Above: Carbon Engineering’s clean fuel, synthesized from CO2 captured from the air and hydrogen split from water. From Carbon Engineering.
Note: We are skeptical of the technical solution of scrubbing the climate of CO2 and turning climate pollution into energy. It is important to continue on the path of transitioning to a 100% clean energy economy for the climate, water, air and healt. We also need an immediate moratorium of building infrastructure for carbon energy. The hope of a technological solution to the climate crisis should not slow the transition that is underway, albeit underway to slowly. KZ
North American scientists may be one step nearer to the dream solution to low-carbon energy, new fuel from CO2, if they can suck it straight from the air and convert it directly into gasoline, diesel or jet fuel.
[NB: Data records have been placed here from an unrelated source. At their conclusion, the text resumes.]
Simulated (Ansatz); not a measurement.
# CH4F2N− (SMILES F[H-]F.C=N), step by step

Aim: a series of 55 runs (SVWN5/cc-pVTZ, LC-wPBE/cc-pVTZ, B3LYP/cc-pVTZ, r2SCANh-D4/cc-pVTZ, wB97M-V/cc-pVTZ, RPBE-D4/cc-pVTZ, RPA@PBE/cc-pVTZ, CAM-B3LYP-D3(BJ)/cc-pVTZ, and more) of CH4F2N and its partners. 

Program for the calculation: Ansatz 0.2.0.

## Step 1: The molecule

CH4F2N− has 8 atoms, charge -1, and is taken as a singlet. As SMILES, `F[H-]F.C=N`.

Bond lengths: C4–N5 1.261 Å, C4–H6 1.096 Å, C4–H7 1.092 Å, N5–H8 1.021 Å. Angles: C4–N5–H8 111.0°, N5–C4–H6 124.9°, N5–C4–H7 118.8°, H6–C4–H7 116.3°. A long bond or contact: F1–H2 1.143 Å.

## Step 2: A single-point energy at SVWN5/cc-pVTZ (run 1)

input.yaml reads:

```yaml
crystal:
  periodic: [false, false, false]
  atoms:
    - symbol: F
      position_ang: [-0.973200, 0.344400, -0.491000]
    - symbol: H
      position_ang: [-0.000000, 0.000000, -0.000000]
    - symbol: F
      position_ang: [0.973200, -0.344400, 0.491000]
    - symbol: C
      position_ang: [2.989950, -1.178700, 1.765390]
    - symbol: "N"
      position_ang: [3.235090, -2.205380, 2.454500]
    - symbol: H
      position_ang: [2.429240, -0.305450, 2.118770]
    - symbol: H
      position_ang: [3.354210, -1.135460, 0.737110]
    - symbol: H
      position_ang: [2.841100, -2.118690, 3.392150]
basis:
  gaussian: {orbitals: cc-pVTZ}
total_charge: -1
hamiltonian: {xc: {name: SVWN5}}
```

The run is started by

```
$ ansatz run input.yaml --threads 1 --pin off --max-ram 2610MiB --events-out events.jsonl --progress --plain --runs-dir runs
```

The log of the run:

That is, they could deliver instant fossil fuels. They could do what nature has done – all coal, oil and natural gas began with carbon dioxide absorbed by living tissue – without the time and expense of deep burial for a hundred million years or so.
In principle, they could also use their direct air capture technology to draw the greenhouse gas from the air, turn it into liquid and store it in a secure geological formation for 100,000 years.
Since the search for low-carbon technologies is driven by the environmental and climate costs of global warming and climate change as a consequence of carbon dioxide emissions from fossil fuel combustion, the trick of converting atmospheric carbon into fuel directly would go some way to limiting climate change.
As ever, the only barrier to such ingenuity would be the cost and the challenge of turning the technology from laboratory prototype to commercial success on an industrial scale.
David Keith, a Harvard researcher who founded a Canadian start-up called Carbon Engineering, and colleagues report in the journal Joule that they have a design for a process that could capture a million tons of carbon dioxide a year in a continuous process, using a fan system and some clever chemistry to absorb and concentrate the captured CO2.
They also calculate that the cost per ton captured will work out somewhere between $94 a ton of carbon dioxide and $232.
And from that point, the captured carbon dioxide could become a feedstock for the manufacture of liquid fuel. Scientists have argued for nearly a decade that the exhausts from power stations and combustion engines should be considered as an asset to be exploited, and researchers around the world have been racing to find ways to take surplus atmospheric carbon and turn it into something that will power a truck or tractor or get a commercial flight airborne.
They have shown in principle that atmospheric carbon dioxide can be converted to rock, potentially for burial, but although other groups have shown that long-term storage of captured carbon dioxide should be possible, there is still argument over whether such storage is either practical or economic.
Some researchers are convinced that the world’s needs could be delivered entirely by renewable energy such as wind and sunlight, but wheeled transport needs portable fuel. So other groups have looked closely at the idea of deriving energy from natural resources.
The latest study offers another way to close the loop, by “inhaling” air, trapping the carbon dioxide with an absorbent liquid, and turning it, with hydrogen, into fuel, using technologies and techniques already commercially in use. But, of course, it requires energy – from natural gas or direct electricity – to power the process that will turn carbon dioxide from spent fossil fuel back into fuel again and keep levels of atmospheric carbon dioxide down.
Something like one-fifth of the global carbon dioxide emissions that are changing the atmosphere and heating the globe are from transport. If the direct-air capture technique could be linked directly to wind or solar energy, those emissions could be reduced.
“Electricity from solar and wind is intermittent; we can take this energy straight from big solar or wind institutions at great sites where it is cheap and apply it to reclaim and recycle carbon dioxide into new fuel,” said Professor Keith.
“Making fuels that are easy to store and transport eases the challenge of integrating renewables into the energy system.”